I've been scraping Craigslist for freelance programming jobs since 2006. This post details the various setups over the years, and how I arrived at being able to scrape their 2022 AJAX pages.
So, initially, believe it or not, I was using the CL RSS feeds in Google Reader. And it was glorious!
Then Google Reader closed and I used RSS Owl and another feed reader for the next ten years.
Then, I believe what happened was Craigslist blocked all the popular RSS readers. So, I think the first scraper I wrote simply scraped the RSS feeds.
Around 2020 Craigslist removed all the RSS feeds. This is when I wrote a scraper to scrape the actual webpages.

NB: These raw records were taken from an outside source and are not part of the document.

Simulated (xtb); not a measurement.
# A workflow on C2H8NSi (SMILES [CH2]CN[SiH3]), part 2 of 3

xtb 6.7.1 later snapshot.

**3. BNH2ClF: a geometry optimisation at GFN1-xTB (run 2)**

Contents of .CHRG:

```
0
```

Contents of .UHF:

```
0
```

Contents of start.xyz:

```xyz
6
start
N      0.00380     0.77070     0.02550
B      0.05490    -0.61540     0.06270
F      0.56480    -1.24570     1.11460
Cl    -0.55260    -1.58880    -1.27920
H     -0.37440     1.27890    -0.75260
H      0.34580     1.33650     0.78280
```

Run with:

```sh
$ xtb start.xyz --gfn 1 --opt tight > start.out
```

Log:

And that brings us to now, in late 2022 Craigslist slowly rolled out a new AJAX page structure that broke my scraper.
Now, most developers will probably laugh at me, but I started to dissect the front-end code in order to scrape the data from the AJAX calls. I found the AJAX URL and it had most of the data I was after, but some necessary data was missing.
I stopped working on it for a number of days, and while I was doing something else I happened to come across Selenium. I looked into Selenium a couple years back but it wasn't really in my toolbox. So, when I bumped into it here, it immediately gave me the idea to load the page, wait for the AJAX to finish, and then basically scrape static HTML. And it worked like a charm! I didn't have to learn their AJAX!
I just wonder if the new CL AJAX pages are mainly to prevent scraping, or did they do it for a different reason?